David Bloom’s currency strategy team at HSBC looks at the issue of oil and foreign exchange rates on Monday, arriving at a clear-cut conclusion.
Determining which currency in which to park one’s money when oil prices are on the rise is dependent on one thing and one thing only — whether said price rises are the result of demand forces or of a supply shock.
Bloom’s team admit they are not in the business of predicting oil prices. However, they do know that an oil price rise driven by demand factors has very different consequences for the FX markets than an oil price rise driven by a supply shock.
The consequences, they say, are best summarised in this chart:
And unfortunately they feel it’s the black arrow scenario — the supply shock option — that we’re currently heading towards.
As they note, this is bad because it takes us to the demand destruction point:
In this scenario we get a supply shock that drives the oil price and this bad for risk because it creates demand destruction. “Other” commodity prices actually come under downward pressure, and one ends up buying the low risk currencies. This is good for the JPY and bad for the MXN. So depending on the reason for the rise in oil price rise, the reaction of MXN-JPY and other exchange rates will be totally different.
Furthermore, this path once again begins to echo what transpired in 2008.

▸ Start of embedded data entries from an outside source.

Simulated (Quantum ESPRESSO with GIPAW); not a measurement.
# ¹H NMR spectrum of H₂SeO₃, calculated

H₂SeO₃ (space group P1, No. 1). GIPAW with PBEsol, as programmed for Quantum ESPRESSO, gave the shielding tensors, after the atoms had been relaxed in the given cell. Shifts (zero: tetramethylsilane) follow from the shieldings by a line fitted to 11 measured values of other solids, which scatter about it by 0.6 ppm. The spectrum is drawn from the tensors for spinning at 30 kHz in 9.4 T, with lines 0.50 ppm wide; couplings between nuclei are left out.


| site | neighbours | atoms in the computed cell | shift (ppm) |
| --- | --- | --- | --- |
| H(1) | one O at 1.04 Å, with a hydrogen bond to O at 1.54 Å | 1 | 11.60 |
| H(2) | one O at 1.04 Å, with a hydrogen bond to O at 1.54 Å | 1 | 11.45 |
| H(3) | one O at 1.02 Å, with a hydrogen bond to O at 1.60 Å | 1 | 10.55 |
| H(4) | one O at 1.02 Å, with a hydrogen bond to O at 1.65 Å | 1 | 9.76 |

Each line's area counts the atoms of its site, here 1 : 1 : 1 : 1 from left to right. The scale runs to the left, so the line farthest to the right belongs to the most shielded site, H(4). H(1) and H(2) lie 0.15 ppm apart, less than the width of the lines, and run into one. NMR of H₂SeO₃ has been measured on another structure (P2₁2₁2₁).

In 2008, oil prices approached USD150 per barrel. Shortly afterwards, the global economy collapsed. There were, of course, other problems at the time – an imploding US housing market, the beginnings of a securitisation crisis, the collapse of Lehman Brothers – but events three years ago nevertheless offer plenty of evidence that substantial changes in oil prices are big news for the global economy. Indeed, for those who believe the global economy is ultimately fuelled by oil and gas (as opposed to, for example, excessive credit), events in 2008 simply confirmed a pattern seemingly in place since the 1970s. Chart 4 shows the level of oil prices in real terms (adjusted using the US consumer price index) tracked against US recessions (grey bars). Regular as clockwork, increases in oil prices of more than 100% lead to declining GDP…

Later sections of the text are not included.